A preliminary hearing into February's deadly bushfires in the Australian state of Victoria has been told people were not properly warned.
The "Black Saturday" bushfires ripped across the state, claiming 173 lives, devastating 78 communities and destroying 2,029 homes.
The counsel assisting the Victorian Bushfires Royal Commission, Jack Rush QC, told the Victorian County Court on Monday that people were not aware they would be dealing with a fire of "phenomenal" speed on 7 February.
He says the fire danger index reached previously unrecorded levels that day, but the only warnings many people received were that there was a total fire ban and it would be a day of extreme fire risk.
Mr Rush says such warnings may not have adequately conveyed the danger.
He says the Commission will hear evidence in the coming weeks that for many people, the warnings were not a trigger to leave their homes early.
"Whilst people knew that the 7th of February would be a day of extreme risk, they did not have the understanding that the risk, as the McArthur Forest Fire Index demonstrated, carried with it the potential of a fire that could not be fought," he said.
"Evidence to be placed before the Royal Commission will indicate that the system of communication of warnings did not cope on 7th February 2009 and that warnings fell behind the advancing fires."
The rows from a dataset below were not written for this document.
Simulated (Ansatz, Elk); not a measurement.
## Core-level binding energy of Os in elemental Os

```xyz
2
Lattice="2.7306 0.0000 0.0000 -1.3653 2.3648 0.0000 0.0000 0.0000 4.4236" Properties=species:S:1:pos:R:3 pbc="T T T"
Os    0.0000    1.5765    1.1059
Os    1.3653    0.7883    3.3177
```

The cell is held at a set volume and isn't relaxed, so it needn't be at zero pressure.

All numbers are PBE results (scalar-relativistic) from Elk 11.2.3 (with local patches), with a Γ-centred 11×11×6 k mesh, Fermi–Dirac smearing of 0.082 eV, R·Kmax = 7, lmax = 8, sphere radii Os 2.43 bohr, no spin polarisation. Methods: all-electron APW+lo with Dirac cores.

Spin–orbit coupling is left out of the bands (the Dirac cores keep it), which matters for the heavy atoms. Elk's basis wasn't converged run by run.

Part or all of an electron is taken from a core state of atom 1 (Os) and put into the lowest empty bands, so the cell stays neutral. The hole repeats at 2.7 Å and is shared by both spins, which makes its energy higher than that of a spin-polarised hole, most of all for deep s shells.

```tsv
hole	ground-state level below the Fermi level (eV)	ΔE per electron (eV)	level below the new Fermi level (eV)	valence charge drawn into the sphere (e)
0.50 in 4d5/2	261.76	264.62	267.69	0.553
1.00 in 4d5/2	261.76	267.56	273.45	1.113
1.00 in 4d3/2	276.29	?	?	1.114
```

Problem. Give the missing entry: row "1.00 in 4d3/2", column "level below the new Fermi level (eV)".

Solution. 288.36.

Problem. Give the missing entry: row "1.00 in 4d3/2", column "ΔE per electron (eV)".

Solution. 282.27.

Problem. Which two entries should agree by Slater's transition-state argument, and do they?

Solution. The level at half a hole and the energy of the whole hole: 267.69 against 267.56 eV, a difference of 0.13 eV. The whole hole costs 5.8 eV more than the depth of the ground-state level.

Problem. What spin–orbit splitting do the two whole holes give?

He said bushfire warnings issued will be a particular focus of the first batch of evidence that will be called by the Royal Commission.
"Evidence will demonstrate people remained in their homes unaware of approaching fires, until it was too late," he said.
Stay or go policy
The stay or go policy will also be a key focus of the Royal Commission.
He said compared to other countries, Australia's bushfire policy is unique, with fire authorities giving the public a choice to evacuate or stay and defend their homes.
"There will be evidence to suggest that accurate or timely information was not available during 7 February 2009," he said.
"Why would a resident of any of the fire affected areas implement the go policy if they were not aware of any fire threat?"
Mr Rush has told the commission there is no national standard for bushfire warnings and he says it is unclear who has responsibility for issuing warnings in Victoria.
Witnesses will begin giving evidence on 11 May and the commission is due to deliver an interim report in August.